Dawg tired, but still dribbling
ATLANTA -- The last time such a through-the-looking-glass example of surrealism followed a tornado, Dorothy wandered the Yellow Brick Road with a scarecrow, a tin man and a cowardly lion.
To borrow the words she shared with her faithful dog: ‘‘Toto, I don't think we're in Kansas anymore.''
Georgia's stay in the Southeastern Conference basketball tournament has now reached the terrain of the abnormal and the paranormal. The Bulldogs now find themselves on another planet, a place of possibility where it's no longer laughable to spin blindly and hit a game-winning shot or beat a better opponent with three post players plagued by foul trouble and the senior floor leader unavailable for the final 7:18 minutes of regulation after fouling out.
Perhaps this final score shouldn't make eyes bulge out of their sockets given what happened earlier in the day, but tell me these numbers on the board at Alexander Memorial Coliseum don't elicit a double-take and a headshake.
Georgia 64, Mississippi State 60.
Between noon and midnight Saturday, the Bulldogs beat a potential NCAA tournament team in Kentucky and an NCAA lock in Mississippi State to reach their first SEC tournament championship game since 1997.
Still, you'd have to go back much farther in the history book to find such an unlikely and remarkable zeroes-to-heroes metamorphosis. In 1983, Georgia entered the SEC tournament as a No. 6 seed, but won the tournament and dribbled their way to the NCAA Final Four with the help of Terry Fair and Vern Fleming. This year's batch of Bulldogs had to negotiate an extra obstacle in order to reach Sunday's 3:30 p.m. championship game against Arkansas. When Georgia became the only No. 6 seed to win the tourney in 1983 in the days before conference expansion, it merely had to win three games since it received a first-round bye.
‘‘I can hardly describe how proud I am of our players,’’ Georgia coach Dennis Felton said. ‘‘We're also determined to come out and play with the same kind of conviction tomorrow.’’

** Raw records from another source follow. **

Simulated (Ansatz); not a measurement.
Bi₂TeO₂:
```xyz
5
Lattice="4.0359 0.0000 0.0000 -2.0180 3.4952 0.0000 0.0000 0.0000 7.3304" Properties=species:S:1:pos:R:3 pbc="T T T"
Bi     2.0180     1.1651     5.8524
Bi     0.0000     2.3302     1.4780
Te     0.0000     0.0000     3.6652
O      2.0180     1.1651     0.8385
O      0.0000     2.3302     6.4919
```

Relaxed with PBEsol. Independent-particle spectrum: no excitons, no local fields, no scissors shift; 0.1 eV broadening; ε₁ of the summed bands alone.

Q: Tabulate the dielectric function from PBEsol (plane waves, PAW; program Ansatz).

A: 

Throughout the tournament, the Bulldogs have received pivotal plays from unlikely sources. Dave Bliss, the offensively-challenged senior center, banked in a game-winning shot in overtime in a first round game against Ole Miss. Freshman Zach Swansey, forced into late action against Kentucky after senior Sundiata Gaines fouled out, spun and hit a 3-pointer to make the difference in overtime against Kentucky Saturday afternoon. Against Mississippi State, Georgia received inspired play from 6-foot-10 center Albert Jackson (12 points, eight rebounds) and junior wing Corey Butler (8 points, 6 rebounds). Swansey also resurfaced as a leader rather than a last-second scorer, taking over the point when Gaines (20 points, 5 rebounds) fouled out with 7:18 to go.
Gaines sustained a hip injury after charging into a Mississippi State defender beneath the basket on his last foul. Felton said he didn't know whether Gaines' availability for the championship game would be in doubt.
After leading by as many as 11 points in the first half, Georgia was forced to come up with inventive ways to hang together given that Gaines, Bliss, Jackson and forward Jeremy Price were all saddled with second half foul trouble. Not to mention the fact that they were extremely fatigued after playing nearly 80 minutes in one day.
‘‘It was definitely a grind,’’ Bliss said. ‘‘I've probably played 120 games (in my career), but never two in a row. This team has really come together over the last few days.’’
The sum has definitely proven to be greater than the individual parts. Keep in mind that this team had lost 11 of 13 games heading into what was supposed to be a very short SEC tournament stay. With one more win, the Bulldogs will crash the NCAA tournament party by bum-rushing their way through the servant's entrance with four wins in four days.
‘‘My parents always say, ‘When you're at the bottom, you have no way to go but up,’’’ Butler said.
So they will play on, albeit with more sleep and more time to study their opponent than they had early Saturday morning. It would be understandable if the Bulldogs hit the wall and run out of fuel against Arkansas, but the potential rewards could prove to be rejuvenating -- for this team and this program as a whole.
‘‘I'm not really sure what motivation you need besides the automatic bid that's at the end of the fourth game,’’ Bliss said.
They're still following the basketball version of the Yellow Brick Road. Somewhere along the way, this team found what the scarecrow, the tin man and the lion lacked.
A brain, a heart and the courage to continue.